The region is rich in talented writers quietly and tenaciously pursuing an avocation. For playwright Dwayne Yancey, that dedication results in staged productions and performances in professional theaters, communities, and schools around the country.
Having published a dozen plays, Yancey is prolific—and that output is in addition to his 1,000 words each day on the editorial page of The Roanoke Times. As editorial page editor, Yancey has a record of analyzing socio-economic and political trends with a deep historical perspective and a regional lens. As a journalist, he’s perhaps more at home asking the questions, but he agreed to answer a few for BOOK CITY ★ Roanoke about his creative work.
BOOK CITY ★ Roanoke: It’s a bit of a revelation to explore your work online. You have quite a track record. How do you get your work into the world?
Dwayne Yancey: Thanks. It’s a good deal of effort. There are two primary paths to getting your plays produced. You can publish them in catalogues that theater companies purchase from. (I have a list of my publishers online at dwayneyancey.com.) Or you can submit your work for consideration in calls for works by individual theaters. Last year I submitted to 297 different theaters, and I’m on track to do the same this year. The acceptance rate is very small. The odds are against any one particular submission — but if you submit enough places, well, eventually you get some acceptances.

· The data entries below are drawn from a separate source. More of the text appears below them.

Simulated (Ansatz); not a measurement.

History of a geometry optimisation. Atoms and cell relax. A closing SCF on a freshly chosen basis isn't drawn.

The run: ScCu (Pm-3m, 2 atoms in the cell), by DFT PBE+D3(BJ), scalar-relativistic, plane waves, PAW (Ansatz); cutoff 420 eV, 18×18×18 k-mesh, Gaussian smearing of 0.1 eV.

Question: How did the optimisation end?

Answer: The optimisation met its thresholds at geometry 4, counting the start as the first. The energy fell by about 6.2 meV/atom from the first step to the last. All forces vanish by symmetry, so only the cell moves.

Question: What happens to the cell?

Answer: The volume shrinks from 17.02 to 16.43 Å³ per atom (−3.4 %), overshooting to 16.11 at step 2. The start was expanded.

BCR: Getting something accepted and staged is really worth celebrating. How many of your plays have been produced?
DY: I’ve had seven full-length scripts fully produced and probably seven others have had staged readings—rehearsed, script-in-hand events. Those are the easiest to count. Most of the productions on my list are shorter works. I won’t dare try to count all those. But At any given time, I have productions scheduled around the country, or sometimes even the world. Here’s the list for production list for 2017.
BCR: I enjoyed looking at the list and the production photographs on your website. Could you tell me about one or two productions that stick out in your mind?
DY: That’s like asking which of your children is the favorite, but I’ll single out two. In 2012, Studio Roanoke produced 57 HOURS IN THE HOUSE OF CULTURE, my play about terrorism. It’s the only full-length script I’ve had produced in Roanoke.
And in 2013, the Barefoot Theatre Ensemble in New York did a staged reading of THE BALLAD OF ALEJANDRO LOPEZ, a play about immigration. The reading was at the Cherry Lane Theatre in Greenwich Village, where Edward Albee had some of his work produced. So, yeah, that was kind of a big deal.
BCR: That’s something, to be able to live in Blue Ridge Mountains, yet have work produced in the theater capital of the world. What about this area inspires your writing?
DY: I like living in a rural area. I’m not sure how that specifically shapes my writing but it brings me the inner calm—or maybe inner turmoil, who’s to say—necessary to write.
BCR: Calmness can go a long way today.
DY: Yes. Some of my favorite characters are almost preternaturally calm. Larsen, the teenage girl in SOFTBALL IS LIFE, is surrounded by chaos and danger. She keeps to herself and takes care of herself — although (spoiler alert) at one point that means bashing somebody over the head with a baseball bat.
BCR: So calm, but only to a point. Newspapers aren’t typically known for their calm pace or setting. What adds to your calm, fuels your creativity?
DY: Music and baseball are two big forces. I always listen to music when I write. I choose music that reflects the tone of the piece I’m trying to write. And I’ve written a few pieces about baseball. So these are things of life I enjoy and they do tie directly to my work.
BCR: And they seem to be working. Thanks for your time and insights.